Trump said at a news conference in February that GM “committed to invest billions of dollars in its American manufacturing operation, keeping many jobs here that were going to leave. And if I didn’t get elected, believe me, they would have left.”
Furthermore, GM pledged it would move axle production — previously built by American Axle & Manufacturing Holdings Inc. — for its next line of full-size pickup trucks, including those previously built in Mexico, to plants in Michigan, creating an additional 450 U.S. jobs.
Reportedly, GM has been scaling back production since last November, citing declining sales of cars as demands rose for SUVs and other larger vehicles.
GM said in November it would cut about 2,000 jobs when it ended the third shift at its Lordstown, Ohio, and Lansing Grand River plants in January. In December, it said it planned to cancel the second shift and cut nearly 1,300 jobs from its Detroit-Hamtramck assembly plant in March.

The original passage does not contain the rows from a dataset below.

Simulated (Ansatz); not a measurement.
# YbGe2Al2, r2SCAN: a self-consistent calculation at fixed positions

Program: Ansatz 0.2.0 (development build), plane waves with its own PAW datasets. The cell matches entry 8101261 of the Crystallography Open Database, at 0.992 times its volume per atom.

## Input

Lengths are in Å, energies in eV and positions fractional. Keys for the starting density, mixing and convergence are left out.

The four rounds of layoffs will cut a total of 4,400 jobs. In recent years, the automaker has been responsible for adding a large number of U.S. jobs, including 105,000 U.S. employees at the end of 2016 (an increase of 8,000 jobs from the end of 2015), according to a GM filing in February.
It was also announced on Monday that “GM will sell its European operations to France’s PSA Group in a move that doubles down on the U.S. company’s aim of being less global but more profitable,” says the report.